Deep learning techniques with powerful expressive abilities become popular for NLP task and achieve good classification performance recently. Different from traditional methods, deep learning is very suitable to automatically learn and find hidden information. Thus, typical methods of deep learning techniques such as convolutional neural network (CNN) have been successfully applied in NER task. For example, Huang et al. [16] combined a long-short-term memory (LSTM) and CRF into a CNN to mine more accurate features for English NER. To make full use of elements information, Ma and Hovy [17] used an end-to-end BiLSTM-CNNs-CRF architecture to address the NER task. Because traditional CNN has weak ability to extract input features of long sequences, Strubell et al. [18] used dilated convolutions to increase the receptive field to alleviate long-distance dependence. However, these methods still lack the ability to learn better representation.

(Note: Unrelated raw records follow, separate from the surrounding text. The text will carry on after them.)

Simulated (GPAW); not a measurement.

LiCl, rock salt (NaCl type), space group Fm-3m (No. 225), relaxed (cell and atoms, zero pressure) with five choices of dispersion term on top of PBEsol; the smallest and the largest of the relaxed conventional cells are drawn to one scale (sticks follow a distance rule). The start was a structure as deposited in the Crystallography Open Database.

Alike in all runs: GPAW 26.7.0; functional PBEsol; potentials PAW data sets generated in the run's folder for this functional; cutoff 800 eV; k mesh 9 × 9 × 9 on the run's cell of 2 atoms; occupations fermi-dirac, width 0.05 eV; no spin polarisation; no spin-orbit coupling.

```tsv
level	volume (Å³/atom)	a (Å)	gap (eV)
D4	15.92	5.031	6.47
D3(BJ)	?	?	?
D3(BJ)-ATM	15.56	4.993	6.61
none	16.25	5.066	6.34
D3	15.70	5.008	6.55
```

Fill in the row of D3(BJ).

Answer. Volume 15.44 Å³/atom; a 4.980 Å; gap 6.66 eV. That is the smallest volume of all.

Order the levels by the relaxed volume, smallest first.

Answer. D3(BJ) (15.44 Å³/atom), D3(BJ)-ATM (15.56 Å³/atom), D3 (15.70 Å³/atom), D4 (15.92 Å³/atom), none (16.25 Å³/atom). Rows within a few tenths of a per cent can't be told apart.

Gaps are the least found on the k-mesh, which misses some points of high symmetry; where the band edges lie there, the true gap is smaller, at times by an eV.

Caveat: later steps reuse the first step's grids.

Due to complex sentence meaning and delimiters, Chinese NER task is more difficult. Chinese has no natural delimiters for spaces as in English, which make word boundaries ambiguous. For example, “劳动公园史展馆 (labor park history exhibition hall)” is an organization name entity type in NER task. But the example can be divided into words of “劳动 (labor),” “公园 (park),” “史 (history),” and “展馆 (exhibition hall)”; “劳动公园 (labor park),” “史 (history)” and “展馆 (exhibition hall)”; “劳动公园 (labor park),” “史展馆 (history exhibition hall)”; or “劳动公园史 (labor park history),” “展馆 (exhibition hall)” in different granularity of segmentation as shown in Figure 1. It is difficult to unify the rules of word segmentation. Therefore, it is difficult to identify the named entity of “劳动公园史展馆 labor park history exhibition hall” correctly based on the word recognition model.
Additionally, the word-based model is not valid for unknown words. The flexible rules of Chinese word formation create a large number of out of vocabulary (OOV) words and named entities are a large part of OOV words, so the model based on Chinese characters is more effective.
Another notable point is that Chinese entity names have close connection with the context. For example, “文章” (Zhang Wen) is treated as a named entity of person in the sentence “文章主演雪豹” (Zhang Wen acts the leading role in Snow Leopard). However, “文章” means “article” or “publication” of the nonentity word in Chinese text in general, which makes models hard to learn the context representation.
To resolve those problems, this paper proposes a dual neural network approach for Chinese NER, which merges the traditional bi-directional long-short-term memory (BiLSTM) structure and self-attention mechanism (ATT) with dilated convolutional neural network (DCNN) to capture more context information, such as character expressions from global and local contexts. Additionally, an NLP pretrained model is used to accelerate the convergence speed.
The proposed network has the following contributions:
A dual neural network architecture is proposed to recognize Chinese named entity. The context characteristics of Chinese characters based on bi-directional encoder representations from transformers (BERT) input are further explored through the dual model, which improves the performance of Chinese NER.
The training speed of the system is not sacrificed for the improved performance of Chinese NER via combining the DCNN and BiLSTM with ATT.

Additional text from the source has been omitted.